The coupled reservoir geomechanical simulation methodology (called "coupled simulation" in this paper) has been developed and tested successfully(1). The UTF Phase A project provided a variety of data measured in the field during the SAGD operation which can be used to history match the SAGD process and verify this methodology.The objective of this paper is to establish the reservoir model and geomechanical model based on the available and assumed reservoir properties. Then, to conduct the coupled reservoir geomechanical simulation and compare the simulation performance with that obtained from the field. Finally, sensitivity analyses were conducted to examine the influence of reservoir parameters on the SAGD simulations.

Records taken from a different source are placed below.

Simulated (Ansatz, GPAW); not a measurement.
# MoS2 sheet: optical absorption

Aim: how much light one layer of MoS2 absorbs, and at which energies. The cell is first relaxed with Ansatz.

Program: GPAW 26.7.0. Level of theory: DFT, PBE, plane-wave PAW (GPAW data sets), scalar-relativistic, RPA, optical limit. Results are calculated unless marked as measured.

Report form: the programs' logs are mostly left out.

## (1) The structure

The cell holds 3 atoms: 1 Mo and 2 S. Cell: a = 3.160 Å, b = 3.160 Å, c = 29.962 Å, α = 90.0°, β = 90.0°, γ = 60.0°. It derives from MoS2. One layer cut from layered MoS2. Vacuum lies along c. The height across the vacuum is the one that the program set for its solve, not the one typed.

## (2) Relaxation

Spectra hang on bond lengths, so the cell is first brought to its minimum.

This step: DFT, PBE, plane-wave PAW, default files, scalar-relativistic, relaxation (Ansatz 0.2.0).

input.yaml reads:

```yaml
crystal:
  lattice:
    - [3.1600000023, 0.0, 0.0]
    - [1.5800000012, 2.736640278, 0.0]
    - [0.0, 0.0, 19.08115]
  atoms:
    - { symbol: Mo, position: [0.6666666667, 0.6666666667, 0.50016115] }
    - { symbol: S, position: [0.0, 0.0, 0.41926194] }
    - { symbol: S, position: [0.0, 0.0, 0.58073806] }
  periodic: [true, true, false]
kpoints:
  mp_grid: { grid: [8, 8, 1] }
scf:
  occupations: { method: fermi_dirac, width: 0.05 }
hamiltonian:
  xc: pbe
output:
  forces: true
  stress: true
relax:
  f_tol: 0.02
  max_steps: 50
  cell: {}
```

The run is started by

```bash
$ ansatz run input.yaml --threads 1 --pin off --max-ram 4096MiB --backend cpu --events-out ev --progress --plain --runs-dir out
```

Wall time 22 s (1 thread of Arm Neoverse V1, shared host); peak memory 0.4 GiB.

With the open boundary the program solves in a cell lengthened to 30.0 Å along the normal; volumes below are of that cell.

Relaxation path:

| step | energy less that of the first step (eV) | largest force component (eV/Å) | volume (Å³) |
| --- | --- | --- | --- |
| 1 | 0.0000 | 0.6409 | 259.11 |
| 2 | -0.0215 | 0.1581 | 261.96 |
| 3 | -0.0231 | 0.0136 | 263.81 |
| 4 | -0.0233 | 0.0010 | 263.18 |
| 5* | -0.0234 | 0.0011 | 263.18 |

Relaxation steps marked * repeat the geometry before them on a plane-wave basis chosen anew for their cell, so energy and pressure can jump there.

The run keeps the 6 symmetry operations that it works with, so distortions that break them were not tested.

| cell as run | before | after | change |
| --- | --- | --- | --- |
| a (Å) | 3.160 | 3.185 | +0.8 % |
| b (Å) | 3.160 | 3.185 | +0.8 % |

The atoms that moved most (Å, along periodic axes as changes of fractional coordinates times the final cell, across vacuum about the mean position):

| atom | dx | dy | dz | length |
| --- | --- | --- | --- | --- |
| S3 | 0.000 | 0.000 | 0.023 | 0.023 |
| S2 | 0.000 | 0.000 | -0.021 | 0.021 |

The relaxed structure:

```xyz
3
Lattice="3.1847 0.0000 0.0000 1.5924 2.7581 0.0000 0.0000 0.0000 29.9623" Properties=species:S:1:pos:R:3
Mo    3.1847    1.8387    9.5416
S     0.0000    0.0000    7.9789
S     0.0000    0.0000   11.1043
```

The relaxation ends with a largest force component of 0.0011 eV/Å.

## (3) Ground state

Project and Reservoir Description
The UTF Phase A project is located 60 km northwest of Fort McMurray, Alberta, Canada. Field operation started in November 1987 and terminated in October 1990. Rottenfusser et al.(2) performed a detailed reservoir characterization. The bottom Clearwater Formation and the McMurray Oil Sands Formation were informally divided into units of A to H. Units D, E and G consist of the major pay zone. Unit F is located between Units E and G and is dominantly shale, grey to light brown in colour, and thinly bedded. Unit F is continuous across the pilot area. It separated the injectors and producers of well pairs Al and A3. Well pair A2 was deliberately drilled so that both wells were above the Unit F barrier(3). The effect of Unit F on the SAGD production performance will be discussed later.
The typical reservoir properties are as follows: average porosity is 35%, horizontal permeability is 1 to 10 darcy, bitumen saturation is about 85% and initial reservoir pressure and temperature are 550 kPa and 8 °C, respectively. Bitumen viscosity at reservoir temperature is 5 ? 106 cP and can be reduced to 7 cP at 220 °C(4).
In total, 14 dedicated thermocouples (AT series), 4 inclinometers (AGI series), 3 extensometers (AGE series) and 5 piezometers (AGP series) were installed (Figure 1). AT1 and AT7 were also used as inclinometer wells. Piezometers were installed in wells AT4, AT9, AT12 and AT14, and a traversing thermocouple string was used to measure temperature in wells AGI1, AGI2, AGI3 and AGI4.